Summary – The Grand Janitor Blog V3

A Read on “Deep Neural Networks for Acoustic Modeling in Speech Recognition” by Hinton et al.

A read on “Deep Neural Networks for Acoustic Modeling in Speech Recognition” by Hinton et al.

* This is the now-classic paper in deep learning, which is for the first time people confirmed that deep learning can improve ASR significantly. It is important in the fields of both deep learning and ASR. It’s also one of the first papers I read on deep learning back in 2012-3.

* Many people know the origin of deep learning from image recognition, e.g. many kids would tell you stories about Imagenet, Alexnet and history from now on. But then the first important application of deep learning is perhaps speech recognition.

* So what’s going on with ASR before deep learning then? For the most part, if you can come up with a technique that cut a state-of-the-art system’s WER by 10%, your PhD thesis is good. If your technique can consistently beat previous techniques in multiple systems, you usually get a fairly good job in a research institute in Big 4.

* The only technique which I recall to be better than 10% relative improvement are discriminative training. It got ~15% in many domains. That happens back in 2003-2004. In ASR, the term “discriminative training” has very complicated connotation. So I am not going to explain much. This just gives you the context of how powerful deep learning is.

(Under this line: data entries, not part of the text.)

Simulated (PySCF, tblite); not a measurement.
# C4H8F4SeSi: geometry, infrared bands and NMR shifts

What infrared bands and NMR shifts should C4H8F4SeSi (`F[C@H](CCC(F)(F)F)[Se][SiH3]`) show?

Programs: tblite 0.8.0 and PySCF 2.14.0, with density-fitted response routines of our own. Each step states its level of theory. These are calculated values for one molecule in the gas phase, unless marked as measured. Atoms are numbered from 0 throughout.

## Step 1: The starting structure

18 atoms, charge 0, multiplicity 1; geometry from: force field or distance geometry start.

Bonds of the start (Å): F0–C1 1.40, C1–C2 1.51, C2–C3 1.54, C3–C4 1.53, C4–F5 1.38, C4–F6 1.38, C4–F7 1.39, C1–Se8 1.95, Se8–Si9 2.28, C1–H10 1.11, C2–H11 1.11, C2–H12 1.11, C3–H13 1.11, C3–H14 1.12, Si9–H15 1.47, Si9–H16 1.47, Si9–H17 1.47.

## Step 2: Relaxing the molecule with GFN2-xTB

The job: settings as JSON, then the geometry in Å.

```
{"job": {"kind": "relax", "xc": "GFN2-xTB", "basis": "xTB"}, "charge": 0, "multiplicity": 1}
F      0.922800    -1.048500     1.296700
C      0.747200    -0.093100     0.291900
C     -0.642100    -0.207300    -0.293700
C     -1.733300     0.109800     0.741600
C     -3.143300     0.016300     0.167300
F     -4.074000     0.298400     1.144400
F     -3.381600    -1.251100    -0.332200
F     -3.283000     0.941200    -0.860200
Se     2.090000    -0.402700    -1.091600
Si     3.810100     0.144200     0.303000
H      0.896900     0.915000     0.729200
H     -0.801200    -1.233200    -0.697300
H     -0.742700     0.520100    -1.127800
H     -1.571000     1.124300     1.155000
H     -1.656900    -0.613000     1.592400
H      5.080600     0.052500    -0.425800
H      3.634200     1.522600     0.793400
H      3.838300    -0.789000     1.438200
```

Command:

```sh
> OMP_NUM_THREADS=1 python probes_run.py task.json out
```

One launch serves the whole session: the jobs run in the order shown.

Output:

* You might be curious what “relative improvement” is. e.g. suppose your original WER is 18%, but you improve from 17%, then your relatively improvement is 1%/18% = 5.56%. So 10% improvement really means you go down to 16.2%. (Yes, ASR is that tough.)

* So here comes replacing GMM with DNN. In these days, it sounds like a no-brainer. But back then, it was a huge deal. Many people in the past tried to stuff various ML technique to replace GMM. But no one can successfully beat HMM. So this is innovative.

* Now then it is how GMM is setup – the ancestor of this work has to trace back to Bourlard and Morgan’s “Connectionist Speech Recognition” in which the authors tried to come up with a Context-independent HMM system by replacing VQ scores with a shallow neural network. At that time, the unit are chosen to be CI-states.

* Hinton’s and perhaps Deng’s thinking are interesting: The unit was chose to be context-dependent states. Now that’s an new change, and reflect how modern HMM system is trained.

* Then there is how the network is really trained. Now you can see the early DLer’s stress on using pre-training because training is very expensive at that point. (I suspect it wasn’t using GPUs).

* Then there is the use of entropy to train a model. Later on, in other systems, many people just use a sentence-based entropy to do training. So in this sentence, the paper is olden.

* None of these are trivial work. But the result is stellar: we are talking about 18%-33% relative gain (p.14). To ASR people, that’s unreal.

* The paper also foresee some future use of DNN, such as bottleneck feature and articulatory feature. You probably know the former already. The latter is more exoteric in ASR, so I am not going to talk about much.

Anyway, that’s what I have. Enjoy the reading!

A Read on “Regularized Evolution for Image Classifier Architecture Search”

(First appeared in AIDL-LD and AIDL Weekly.)

This is a read on “Regularized Evolution for Image Classifier Architecture Search” which is the paper version of AmoebaNet, the latest result in AutoML (Or this page: https://research.googleblog.com/…/using-evolutionary-automl…)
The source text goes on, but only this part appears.